If any of you have been reading me for a while, you know about my Hair. Naturally curly, takes forever to get dry after I wash it, needs lots of “product”, and on and on. You also know I use soup can sized rollers, orange and purple, that , while in use, makes me look like an orange and purple crested alien. Like from the planet Zork. Anyway, yesterday I was all crested out and sitting under the dryer when it occurred to me that I needed to go out and collect tomatoes before it got too hot.

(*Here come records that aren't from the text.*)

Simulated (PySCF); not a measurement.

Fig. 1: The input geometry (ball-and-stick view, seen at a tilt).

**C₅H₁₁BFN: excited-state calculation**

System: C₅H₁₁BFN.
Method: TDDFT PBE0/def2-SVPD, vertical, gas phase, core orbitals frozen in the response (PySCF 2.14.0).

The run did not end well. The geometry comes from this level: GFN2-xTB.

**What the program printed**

So, I got out from under the dryer and grabbed a big bowl. My granddaughter, Anna, was watching television and I called to her that I’d be in the garden – still fully crested. I found lots of tomatoes and as I was plucking away, a Fedex truck pulled into the driveway. Uh, oh.
“Crud!” I said to myself. “I hope he doesn’t need a signature.” Our garden is up the hill a ways and he couldn’t see me, but I sure didn’t want to go sign anything in my alien state. So – I skittered over to the asparagus patch, grown up into tall ferns, and scrunched down.
Peeking through the ferns, I watched him walk slowly over the gravel walk and approach the back door, which was open.
“Crud! “ I said to myself from behind the kindly asparagus patch. “If he knocks on the door, I’ll have to go down.” I didn’t want Anna to answer the door or worse, answer the door and point to Grandma skulking around in the asparagus. With my Coke bottle bottom glasses and no makeup, too! (a very trendy look on Zork, though).
“Dang!” I said to myself. “I suppose I could just yell ‘Go ahead and leave it. Pretend I signed’!” He’d look up the hill and I’d wave gently then duck back down.
I crouched. He peered through the screen door. Then he looked at the small box in his hand and set it on the patio beside the door.
As he strolled back down the gravel walk I maneuvered in the asparagus to make sure he couldn’t see me even if he bothered to look up the hill. Lucy Ricardo and Hyacinth Bucket would have felt my pain.
Boy, some days its just not safe to go outside in your alien get up. You just never know when someone dressed in a perfectly normal fashion will come around trying to give you something.
In the box? My new Trac Phone. Hubby’s bringing me into the 21st century (right, Karen?)